Director: Tsai Ming-liang
Cast: Lee Kang-sheng, Chen Shiang-chyi, Lee Yi Cheng
Plot: An alcoholic man and his two young children barely survive in Taipei. They cross path with a lonely grocery clerk who might help them make a better life.
Awards: Won Grand Special Jury Prize & Golden Mouse - Special Mention (Venice).
Rating: M18 for some nudity.
IN RETROSPECT (Spoilers: NO)
You won't see the cabbage the same way again after viewing Stray Dogs. That could be said of the watermelon in The Wayward Cloud (2005), the sexually explicit film that director Tsai Ming-liang dabbled with in the mid -2000s. His latest won him the Jury Prize at the Venice Film Festival, and Best Director and Best Actor at last year's Golden Horse Awards.
Stray Dogs is not to everyone's taste, but it doesn't mean that you won't be able to appreciate it. I didn't quite enjoy it, but as a film bearing the mark of an artist whose style and mode of storytelling vastly differ from his contemporaries, it is quite an experience to see it on the big screen, as I did as part of the 25th Singapore International Film Festival.
Perhaps storytelling is too loose a word to use here – Stray Dogs doesn't function as a narrative. Rather, it is a series of striking visual compositions, nearly all of which are still shots and long takes. They come together not to tell a story, at least not immediately, but to build an essence (I'm thinking abstract here) that allows us to be in constant contemplation and meditation with what the 'story' is.
The story is what we perceive to see or feel. Tsai's formidable skill in making us feel this particular way, not emotionally in the grounded dramatic sense, but in a metaphysical sense, is something to behold. That is the mark of his authorship. He even goes to the extent of signing off with his signature before the end credits roll.
Stray Dogs is his art piece, exploring themes of poverty and hardship without the need for a story. As one of the world's exponents of 'slow cinema', Tsai's film can sometimes be frustrating to see, like watching a snail cross a road, yet it is an interesting sight.

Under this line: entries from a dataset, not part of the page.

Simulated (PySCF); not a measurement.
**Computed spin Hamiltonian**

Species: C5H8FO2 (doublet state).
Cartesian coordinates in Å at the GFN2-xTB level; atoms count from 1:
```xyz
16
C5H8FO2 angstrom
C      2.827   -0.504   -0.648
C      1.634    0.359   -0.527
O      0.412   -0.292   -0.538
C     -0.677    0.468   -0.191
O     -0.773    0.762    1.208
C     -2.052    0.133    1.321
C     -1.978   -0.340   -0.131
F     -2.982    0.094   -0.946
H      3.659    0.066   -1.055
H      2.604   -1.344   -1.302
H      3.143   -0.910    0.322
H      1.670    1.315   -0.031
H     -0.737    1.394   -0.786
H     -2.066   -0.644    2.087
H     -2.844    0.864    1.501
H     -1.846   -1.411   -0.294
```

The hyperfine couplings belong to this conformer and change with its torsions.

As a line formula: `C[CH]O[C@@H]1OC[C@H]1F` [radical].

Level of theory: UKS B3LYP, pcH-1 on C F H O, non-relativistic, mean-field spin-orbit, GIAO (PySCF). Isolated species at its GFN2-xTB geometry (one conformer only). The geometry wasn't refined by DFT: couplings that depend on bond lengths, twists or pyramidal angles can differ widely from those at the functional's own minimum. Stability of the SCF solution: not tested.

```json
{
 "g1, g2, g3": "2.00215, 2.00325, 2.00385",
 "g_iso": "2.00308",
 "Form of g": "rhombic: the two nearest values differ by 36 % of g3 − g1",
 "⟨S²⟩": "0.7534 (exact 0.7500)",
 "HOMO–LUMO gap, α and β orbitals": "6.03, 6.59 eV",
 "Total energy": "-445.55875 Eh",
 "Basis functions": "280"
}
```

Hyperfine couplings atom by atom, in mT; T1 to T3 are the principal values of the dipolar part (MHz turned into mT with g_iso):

He can hold a still shot with nothing much moving in the frame for a good ten minutes. It is intentional but sometimes feels too excessive for its own good. It is as much a cinema of minimalism as it is a cinema of excess.
Lee Kang-sheng's strong performance as an alcoholic father of two kids is our anchor point, and quite importantly so, as Stray Dogs is a film without any. Shot in Taiwan, and evoking a quality of impermanence unique to Tsai's works, the film shows us that the longer a still shot is held, the deeper one becomes one with the characters, through their space and time.
Verdict: Frustratingly deliberate in its pacing, yet one draws contemplation from the film’s unique stillness, all from one of the most formidable artists of ‘slow cinema’ of our time.